I’ll be traveling to Yuma, Colorado September 10-12 to check out the M12 Experimental Site and participate in Old Threshers.
trains!
I’ve been pretty disappointed that remnants of railroads once traveling from Boulder deep into the mountains are gone for the most part without a trace (see Switzerland Trail post). So I was quite excited recently to find, via a bike ride filming adventure down Valmont, this lot belonging to the Boulder County Railway Historical Society, offering up a bit of a connection to long gone lines.
on the Switzerland Trail
This chimney is all that’s left of what used to be a train station on the Switzerland Trail, formerly a narrow gauge railroad that ran from Boulder to Ward, hauling mining spoils and tourists. Now the railroad grade has trails/ dirt roads, and the former station is a picnic ground.

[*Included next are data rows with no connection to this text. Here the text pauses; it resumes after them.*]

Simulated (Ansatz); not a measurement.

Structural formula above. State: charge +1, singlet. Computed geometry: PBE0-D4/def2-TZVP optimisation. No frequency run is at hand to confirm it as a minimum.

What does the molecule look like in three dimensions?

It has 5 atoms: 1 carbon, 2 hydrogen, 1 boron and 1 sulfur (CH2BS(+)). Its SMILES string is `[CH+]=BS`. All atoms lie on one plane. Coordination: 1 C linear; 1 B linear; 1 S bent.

I am still looking for more recognizable railroad relics in the neighborhood of the Switzerland Trail for the film I’m working on that was originally about Ward and is now more about a reversal of the process of “civilization,” expansion and settlement as dramatized in Western films.
Huerfano Valley
One of the projects I am currently working on examines the layers of history in the landscape of/ surrounding the Sangre de Cristo mountains in Southern Colorado. Over the years (decades/ centuries) the Sangres and environs have served as something of a magnet for Native Americans not particularly interested in playing nice with usurping European settlers, outlaws of various stripes, and in the 1960s and 70s, hippies and back-to-the-landers forging new ways of living.
In the course of my research, I found that some of the communes established in the area were still going strong. This past weekend, I paid a visit to Libre, a community of hand-built homes nestled in the Huerfano valley and still very much vibrant 40 years after its inception. Nic Seivert snapped a couple of digital pics of structures and landscape while I wielded the Bolex.